Dear Football Association: why not look into making Roberto Martínez the England manager while there is still time? Or at the very least, if Roy Hodgson has done nothing to warrant being deposed, send the Everton manager along to the next World Cup draw to keep up everyone’s spirits in the event of a tough group.
Greg Dyke, who rubbished England’s chances before they even qualified and greeted their Group D allocation with a defeatist gesture that he deserved to have instantly pinged around the world, is already looking like he ought to be deposed.
The FA chairman could learn something from a manager who won the FA Cup with Wigan Athletic and who has just supervised Everton’s first Premier League win at Manchester United at his first attempt: namely that you don’t achieve the seemingly impossible without having a go.
Even as Alan Shearer sneered in the BBC studios, Martínez was looking on the bright side, pointing out that Italy versus England would not be an unequal challenge in the heat and humidity of Manaus – politely ignoring how heavily the stats favoured the Italians when the sides last met in Kiev last year – and suggesting that the reward for getting out of the group would be a round of 16 game against a side from the none-too-frightening Group C. Shearer admitted he was daunted by the draw; Martínez instinctively identified a positive to cling to.

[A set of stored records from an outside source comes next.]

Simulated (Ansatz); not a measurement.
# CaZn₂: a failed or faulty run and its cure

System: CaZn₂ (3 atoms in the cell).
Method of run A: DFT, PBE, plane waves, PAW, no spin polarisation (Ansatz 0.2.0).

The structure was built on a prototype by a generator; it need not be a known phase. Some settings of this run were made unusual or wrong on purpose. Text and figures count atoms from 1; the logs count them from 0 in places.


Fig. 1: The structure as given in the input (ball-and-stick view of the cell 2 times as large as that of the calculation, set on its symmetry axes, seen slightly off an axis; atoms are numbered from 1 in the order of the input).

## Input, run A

Should England finish first or second in Group D they would go on to face Colombia or Ivory Coast, unless Greece or Japan spring any surprises. On paper at least, that represents a winnable game, and that is how England should approach the task ahead. Regardless of their fairly consistent record of departing tournaments at the quarter-final stage in recent years, any side reaching the last eight with a few wins and a fair wind behind it has a chance of building momentum.
That’s the theory anyway. It is only a theory, and maybe even less than that, a mere frame of mind, but it is better than shaking one’s head and resigning oneself to an early exit.
There are two things that England should not contemplate at this stage. One is doing any worse than they did at the last World Cup – it is just not possible – and the other is what happens after the round of 16. Which is that Spain or Argentina lie in wait in one half of the draw, while Brazil and Germany will most likely provide the opposition in the other. It is best not to look that far ahead, though England do have to look beyond the group stage, or at least approach the group stage like a team with faith in its ability to progress.
Little point now in bemoaning the bad luck that saw Sir Geoff Hurst pull England’s name out just ahead of France, who scraped into the World Cup finals but ended up in cushy Group E. England would have liked that group, which could easily lead to a knockout round meeting with Nigeria or Bosnia-Herzegovina, but they faced a similarly gentle first stage in South Africa three years ago and almost made a mess of it.
There is some evidence that England fare better against stronger opposition. When they were in the alleged group of death in Japan 2002 they managed to send Argentina and Nigeria home early, and though Uruguay deserve every respect in what could turn out to be the crucial middle game in São Paulo on 19 June, they are not as formidable as Brazil or Argentina or as highly ranked as Colombia. It could even be pointed out that they only made it to the finals via a play-off, though it is possible to take positive thinking too far. So did Portugal, and England would not necessarily have fancied fifth-ranked Cristiano Ronaldo and his pals.
It will be Mario Balotelli and his pals instead (seventh), followed by Luis Suárez and his pals (sixth), and England will just have to make the best of it.
It is perhaps worth remembering that no European team has won a World Cup in South America, although the old distinctions are becoming a bit blurred now that just about everybody plays club football in Europe, and that only once, in 1986, has a World Cup been won by a team outside the first group of seeds.
Facing such odds it seems facile to complain about your luck in the group-stage draw. Better to set sail in the spirit of adventure. Argentina were not particularly strong in 1986, but they had a persuasive matchwinner in Diego Maradona who effectively, if not quite literally, won the tournament on his own. You could call that luck, or you could say Maradona made his own luck. Peter Shilton certainly would.
England need a hand from somewhere but, despite what the bookmakers and the FA chairman think, the task is not hopeless until the manager and his players begin believing it to be so. Between now and the first game will be when Hodgson really earns his money.